We are certain that defendants did not consider the instruction given prejudical because it appears of record that the instruction on accomplice testimony tendered by defendants would have required the jury to make the finding that the witness was an accomplice! N.C.P.I.Crim. 104.25 (Oct. 1974). Thus any error in the judge's charge was invited by defendants.
Defendants' claim that the court should have defined accomplice is without merit. Judge Friday did define accomplice. Moreover, his definition was in substantial conformity with the definition requested by defendants and was not required to be identical. State v. Bailey, supra.
The assignments of error relating to the judge's instructions on accomplice testimony and immunity grants are overruled.
In defendants' next assignment of error, they claim the court erred in failing to strike the testimony of Vernon Robert Fragiacomo or to grant a mistrial for the failure of the State to provide a prior recorded statement of the witness as per a pretrial discovery order. The discovery order was entered by Superior Court Judge Bruce B. Briggs on 20 November 1975, after defendants moved for discovery pursuant to G.S. 15A-903.
Judge Briggs' order, among other things, required the State to allow the defendants to examine, inspect, copy, or photograph the following:"5. Other papers, documents, photographs, mechanical or electronic recordings, tangible objects in control of the State relative to said case."

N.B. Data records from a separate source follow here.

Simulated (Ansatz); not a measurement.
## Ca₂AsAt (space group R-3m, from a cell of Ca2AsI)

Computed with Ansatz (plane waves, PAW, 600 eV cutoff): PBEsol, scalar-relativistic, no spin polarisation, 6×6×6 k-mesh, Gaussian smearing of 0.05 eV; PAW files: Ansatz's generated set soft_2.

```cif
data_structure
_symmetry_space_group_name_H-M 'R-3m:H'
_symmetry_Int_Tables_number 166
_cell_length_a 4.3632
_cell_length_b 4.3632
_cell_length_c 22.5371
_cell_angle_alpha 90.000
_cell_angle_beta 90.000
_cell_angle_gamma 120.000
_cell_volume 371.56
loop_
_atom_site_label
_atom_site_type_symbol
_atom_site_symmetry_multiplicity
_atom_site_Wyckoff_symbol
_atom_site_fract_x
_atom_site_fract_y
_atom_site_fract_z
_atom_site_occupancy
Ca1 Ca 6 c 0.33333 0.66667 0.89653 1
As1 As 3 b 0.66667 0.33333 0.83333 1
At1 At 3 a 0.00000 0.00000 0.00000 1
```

G.S. 15A-903(d), upon which the order was apparently based, provides as follows:"Documents and Tangible Objects. Upon motion of the defendant, the court must order the solicitor to permit the defendant to inspect and copy or photograph books, papers, documents, photographs, motion pictures, mechanical or electronic recordings, tangible objects, or copies or portions thereof which are within the possession, custody, or control of the State and which are material to the preparation of his defense, are intended for use by the State as evidence at the trial, or were obtained from or belong to the defendant."
*839 The official commentary to G.S. 15A-903 interprets this subsection to allow discovery of:"(5) Books, papers, documents, photographs, motion pictures, mechanical or electronic recordings, and tangible objects in the control of the State and which are: a. Material to the preparation of the defense; or b. Intended for use by the State as evidence; or c. Were obtained from or belong to the defendant." Official Commentary, G.S. 15A-903 (1975).
In the course of Fragiacomo's testimony, at trial, a voir dire examination was held of Deputy Sheriff Sam Williams. The deputy revealed that Fragiacomo's statement was recorded on tape and a transcript of the statement furnished to the district attorney. Neither the recording nor the transcript was ever furnished to the defense. Defense counsel argued that the recording should have been disclosed as per the discovery order and moved that Fragiacomo's testimony be stricken from the record or that a mistrial be declared. The district attorney, out of the presence of the jury, adamantly stated that he would not allow defendants to hear the recording or read the transcript. He threatened to resign if the law of the State compelled him to turn over the tape or the transcript and indicated that all the other district attorneys in the State would do likewise. At length, the district attorney argued that neither the law nor Judge Briggs' order authorized discovery of the statement in question. Unfortunately, the district attorney's argument exceeded the bounds of propriety and was not restrained by the trial judge. Ultimately, Judge Friday ruled the recording and transcript were the "work product" of the State and denied the defendants' motions.
On appeal, the State contends that G.S. 15A-903 does not require disclosure of Fragiacomo's recorded statement because (1) it was not used during the trial of the case and (2) Fragiacomo was neither a defendant or a codefendant. The State further contends that the order of Judge Briggs exceeded his authority under G.S. 15A-903 and thus, was a nullity. Defendants maintain that both the order and G.S. 15A-903 required the disclosure.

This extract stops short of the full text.